Introduction to RDBMS and MySQL

 

 

Topics:

  1. Introduction.
  2. Relational Databases.
  3. Data Types.
  4. Database Creation.
  5. NULL's.
  6. Dropping a table.
  7. SQL-DML commands (Insert, Select, Update, Delete).
  8. Describing a table.
  9. Running SQL commands from a file (Scripting)

 

Introduction:

In the mid 1970s SQL was developed under the name SEQUEL at the IBM San Jose research Facilities to be the data manipulation language for IBM's prototype relational model DBMS, System R. In 1980, the language was renamed SQL to avoid confusion with an unrelated hardware product called SEQUEL. SQL is used as the data manipulation language for IBM's current production offering in the relational DBMS arena, DB2. Most relational DBMSs, including MySQL, use a version of SQL as a data manipulation language.

In this chapter you also will learn how to assign data types for columns in the database; learn about a special type of value, called a null value; and see how such values are handled during database creation. Finally, you will learn how to load a database by adding data to the tables that are created.

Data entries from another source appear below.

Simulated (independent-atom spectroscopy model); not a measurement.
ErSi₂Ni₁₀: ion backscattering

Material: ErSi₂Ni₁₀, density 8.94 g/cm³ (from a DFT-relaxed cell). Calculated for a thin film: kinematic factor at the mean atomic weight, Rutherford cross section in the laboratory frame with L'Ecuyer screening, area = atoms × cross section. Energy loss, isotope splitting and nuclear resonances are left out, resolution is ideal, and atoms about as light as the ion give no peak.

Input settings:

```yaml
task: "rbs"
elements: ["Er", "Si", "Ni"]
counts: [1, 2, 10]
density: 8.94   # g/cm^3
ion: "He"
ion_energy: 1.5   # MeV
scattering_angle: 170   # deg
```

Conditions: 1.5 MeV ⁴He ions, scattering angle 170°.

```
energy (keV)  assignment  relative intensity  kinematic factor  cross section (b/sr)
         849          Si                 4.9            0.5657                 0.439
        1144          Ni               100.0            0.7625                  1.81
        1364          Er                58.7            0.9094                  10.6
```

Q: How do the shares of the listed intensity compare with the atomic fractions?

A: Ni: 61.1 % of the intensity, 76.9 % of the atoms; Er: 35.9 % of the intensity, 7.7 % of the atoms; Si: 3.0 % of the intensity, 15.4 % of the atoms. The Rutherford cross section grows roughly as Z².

A relational database is essentially a collection of tables. A relational database is perceived by the user as being just such a collection. (The phrase "perceived by the user" simply indicates that this is how things appear' to the user, not what the DBMS is actually doing behind the scenes,) You might wonder why this model is not called the "table" model, or something similar if a database is a collection of tables. Formally, these tables are called relations, and this is where the model gets its name.

Entities, Attributes, and Relationships:

There are some terms and concepts that are very important for you to know in the database environment. The terms entity, attribute, and relationship are fundamental when discussing databases. An entity is like a noun; it is a person, place, thing, or event. The entities of interest to a sales database, for example, are such things as customers, orders, and sales reps. The entities that are of interest to a school include students, faculty, and classes; a real estate agency is interested in clients, houses, and agents; and a used car dealer is interested in vehicles, customers, and manufacturers.

An attribute is a property of an entity. The term is used here exactly as it is used in everyday English. For the entity person, for example, the list of attributes might include such things as eye color and height. For a customer table, the attributes of interest are such things as first name, last name, address, city, and so on.

The final key term is relationship. A relationship is the association between entities. For example, there is an association between customers and sales reps. A sales rep is associated with all of his or her customers, and a customer is associated with his or her sales rep. Technically, you say that a sales rep is related to all of his or her customers, and a customer is related to his or her sales rep.

This particular relationship is called a one-to-many relationship because one sales rep is associated with many customers, but each customer is associated with only one sales rep. (In this type of relationship, the word many is used in a way that is different from everyday English; it might not always mean a large number. In this context, for example, the term many means that a sales rep may be associated with any number of customers. That is, one sales rep can be associated with zero, one, or more customers.)

How does a DBMS that follows the relational model handle entities, attributes of entities, and relationships between entities? Entities and attributes are fairly simple. Each entity has its own table. In a typical sales database, there is one table for sales reps, a separate table for customers, and so on. The attributes of an entity become the columns in the table. In the table for sales reps, for example, there is a column for the sales rep number, columns for the sales reps' names, and so on.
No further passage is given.